Saturday, October 03, 2009


We chose to extend our stay in HCMC/Saigon, and by doing so we've also decided to extend our Vietnam visas (at a later, and more convenient, date). Now with only 15 days left on our visa, 7 more places we want to visit, plus the desire to cycle a decent amount of the country (including some of the Ho Chi Minh trail), and extension is essentially mandatory. Nha Trang, Danang, Hoi An, Hue, Hanoi, Halang Bay, and Sapa all sound too interesting to skip. Extending, probably for between a week and ten days (we'll get another 30 day visa but won't use it all), won't negatively effect our overall time schedule, it'll just push our Thailand entry date back a bit from the planned date of November 18th, though that assumes we spend our full month in Laos... and that is WAY too far off for us to figure out right now! Sorting out one country is complicated enough, never-mind two, but we've got to juggle everything to make sure we see and do all that we can, while not sacrificing riding time, but also keeping our focus to be back in Thailand “on time” so that we can get to the southern beaches for a little while before returning to America around December 10th.
Right now we're on a seven-hour (maybe?) bus ride to Dalat, a so-called hill station in the central highlands of Vietnam. Our stay there will be short, probably only a day, and then we'll take off through, and hopefully mostly down, the surrounding hills to get to Nha Trang on the coast. We're even with the clouds right now, though the pounding rain only lasted a little while. Unlike the heat of the Mekong Delta and surrounds, it's quite cool and comfortable here in the hills.

Back in HCMC, we wrapped our time there by retrieving our bicycles, fixed up quite nicely for only 100,000 Dong ($5), plus another 200,000 Dong for four new brake pads. We'll probably destroy these new brakes when we cycle out of the hills, but at least it'll be fun ruining them. As for our daytrip outside the city, both our destinations were pretty interesting.

The Cao Dai Holy See was a unique religious experience, combining traditional Vietnamese music and song with a mixture of eastern and western religions.

The architecture was colorful and gaudy, most everyone was dressed in white,

and a gallery upstairs was designated for the large amount of camera-clutching tourists, ourselves obviously included.


The ceremony was certainly the focus, the slight carnival atmosphere not quite interfering with the serious chants and prayer.
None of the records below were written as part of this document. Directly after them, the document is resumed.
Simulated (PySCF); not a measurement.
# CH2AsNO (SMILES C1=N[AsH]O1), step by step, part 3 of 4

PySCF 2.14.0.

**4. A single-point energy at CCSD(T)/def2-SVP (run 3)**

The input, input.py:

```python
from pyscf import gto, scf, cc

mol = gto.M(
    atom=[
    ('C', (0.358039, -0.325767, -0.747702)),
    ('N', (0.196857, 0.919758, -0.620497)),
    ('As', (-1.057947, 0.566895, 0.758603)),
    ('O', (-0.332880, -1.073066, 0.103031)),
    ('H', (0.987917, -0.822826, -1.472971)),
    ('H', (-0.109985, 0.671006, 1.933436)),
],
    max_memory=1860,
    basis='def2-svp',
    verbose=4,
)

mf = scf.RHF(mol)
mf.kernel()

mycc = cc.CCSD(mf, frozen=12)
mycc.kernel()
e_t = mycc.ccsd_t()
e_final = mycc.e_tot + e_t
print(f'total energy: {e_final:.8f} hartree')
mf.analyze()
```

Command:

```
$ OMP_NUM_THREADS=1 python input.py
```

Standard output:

The Cu Chi Tunnels were also pretty unusual, the former Viet Cong stronghold from which Saigon was ultimately toppled. 200 km of tunnels lie underground, although only small sections are maintained for tourism. They are dark and small (though still enlarged for Western visitors), definitely claustrophobic, and at times painful to navigate since our bodies weren't exactly designed for awkward crouch-walking.
Around the tunnels are plenty of kitschy displays, some simply morbid traps, and even a somewhat pricey shooting range.


Luke was daring enough to explore an authentic and completely dark tunnel, while the rest of us were content with only the somewhat lighted and expanded main tunnel.





Those traps, numbering about ten, were gruesome and designed to maim and kill invading American soldiers.



It was strange being an American tourist in a place so plainly anti-American, yet the conflict of capitalism versus communism that provoked the Vietnam War seems almost hilarious when capitalist Western visitors make up the bulk of the tourists visiting the preserved tunnels of communist resistance fighters. Plus, of course, Vietnam is still technically a Socialist state, though it really appears that the average Vietnamese person is much more a capitalist than the government wants to concede. Presumably the north will be much more socialist than the south, we'll let you know when we get there...

But speaking of government propaganda and terrible atrocities, what of the War Remnants Museum? The ride there was certainly entertaining, though slow since we took cycle-shaws, and out front were plenty of captured American military equipment.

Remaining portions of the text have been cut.